I am stuck on the following problem that is as follows:
The integral equation $\quad \varphi(x)-\lambda \displaystyle\int_{-1}^{1}\cos[\pi(x-t)]\varphi(t) dt= g(x)$ has
1.a unique solution for $ \lambda \ne 1$ when $g(x)=x$
2.no solution for $\lambda \ne 1$ when $g(x)=1$
3.no solution for $\lambda =1$ when $g(x)=x$
4.infinite number of solutions for $\lambda =1$ when $\quad g(x)=1.$
What I did:
$$\begin{align}\quad g(x)&= \varphi(x)-\lambda \displaystyle\int_{-1}^{1}\cos[\pi(x-t)]\varphi(t)dt \\ \implies g(x) &=\varphi(x)-\lambda \displaystyle \int_{-1}^{1}\cos[\pi x-\pi t]\varphi(t)dt\\ &= \varphi(x) -\lambda \displaystyle\int_{-1}^{1} [\cos \pi x \cos \pi t +\sin \pi x \sin \pi t]\varphi(t)dt \\&=\varphi(x)- \lambda\cos \pi x\displaystyle\int_{-1}^{1} \cos \pi t \varphi(t)dt -\sin \pi x \displaystyle\int_{-1}^{1} \sin \pi t \varphi (t) dt \\&=....??\end{align}$$
Can someone explain with some details about how to tackle these types of problem.Thanks in advance for your time.
MY REATTEMPT TO THE PROBLEM:
( Using @Glen O 's suggestion)From the given problem we see,$$\begin{align}\quad \varphi(x)&=g(x)+\lambda \{A \cos (\pi x)+B \sin (\pi x)\} \end{align}$$,where $A=\displaystyle \int_{-1}^1 \cos(\pi t)\varphi(t)dt \longrightarrow \clubsuit$ and
$B=\displaystyle \int_{-1}^1 \sin(\pi t)\varphi(t)dt \longrightarrow \spadesuit$ .

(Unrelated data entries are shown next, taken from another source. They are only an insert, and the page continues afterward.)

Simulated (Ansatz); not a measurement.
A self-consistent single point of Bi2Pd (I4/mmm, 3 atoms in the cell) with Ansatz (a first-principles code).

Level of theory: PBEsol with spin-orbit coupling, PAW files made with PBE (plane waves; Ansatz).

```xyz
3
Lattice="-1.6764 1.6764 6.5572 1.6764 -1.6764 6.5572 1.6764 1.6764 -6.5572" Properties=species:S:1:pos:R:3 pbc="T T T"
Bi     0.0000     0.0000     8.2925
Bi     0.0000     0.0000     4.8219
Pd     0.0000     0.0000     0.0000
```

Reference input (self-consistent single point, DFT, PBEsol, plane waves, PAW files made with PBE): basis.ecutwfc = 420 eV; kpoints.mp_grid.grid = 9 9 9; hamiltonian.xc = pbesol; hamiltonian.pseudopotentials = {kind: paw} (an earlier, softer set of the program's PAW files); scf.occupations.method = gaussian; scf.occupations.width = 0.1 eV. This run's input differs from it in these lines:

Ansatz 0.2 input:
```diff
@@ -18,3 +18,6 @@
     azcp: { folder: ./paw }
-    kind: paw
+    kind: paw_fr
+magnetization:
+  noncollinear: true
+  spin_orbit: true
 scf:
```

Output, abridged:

After calculations,we get from $ \clubsuit \space \text{and}\space \spadesuit \space , A(1-\lambda)=\displaystyle \int_{-1}^1 \cos(\pi t)g(t)dt \space \text{and} \space B(1-\lambda)=\displaystyle \int_{-1}^1 \sin(\pi t)g(t)dt$ .
Now,(1) for $\lambda \ne 1,g(t)=t$,we get $A(1-\lambda)=0,B(1-\lambda)=\frac{2}{\pi}$ and so we can have a unique value of $A$ and $B$ and hence option $1$ is true.
(2)For $\lambda \ne 1,g(t)=1,$ we get $A(1-\lambda)=0,B(1-\lambda)=0$ and so we have $A=B=0$ and hence equation turns out to be $\varphi(x)=g(x)$ and hence no solution and so statement $2$ holds good.
(3)For $\lambda= 1,g(t) =t,$ we get $ 0 \times B=\frac{2}{\pi}$ which is impossible and hence statement $3$ does not hold.
(4)For $\lambda= 1,g(t) =t,$ we get $A(1-\lambda)=0,B(1-\lambda)=0$ and infinite number of values for $A,B$ is posssible. And hence statement $4$ holds true.
Am I missing something in my argument? Please feel free to comment.
Hint: As you correctly note, you may write the integral equation in the form
$$ \varphi(x) - \lambda \cos(\pi x)\int_{-1}^1\cos(\pi t)\varphi(t)dt-\lambda \sin(\pi x)\int_{-1}^1\sin(\pi t)\varphi(t)dt=g(x) $$ Notice that the integrals evaluate to simple numbers. So we have a solution of the form $$ \varphi(x) = g(x)+\lambda\big(A\cos(\pi x)+B\sin(\pi x)\big) $$ Now, $A=\int_{-1}^1 \cos(\pi t)\varphi(t)dt$. What do you get if you substitute our solution in for $\varphi(t)$, given $g(x)$? Similarly, what do you get for $B$?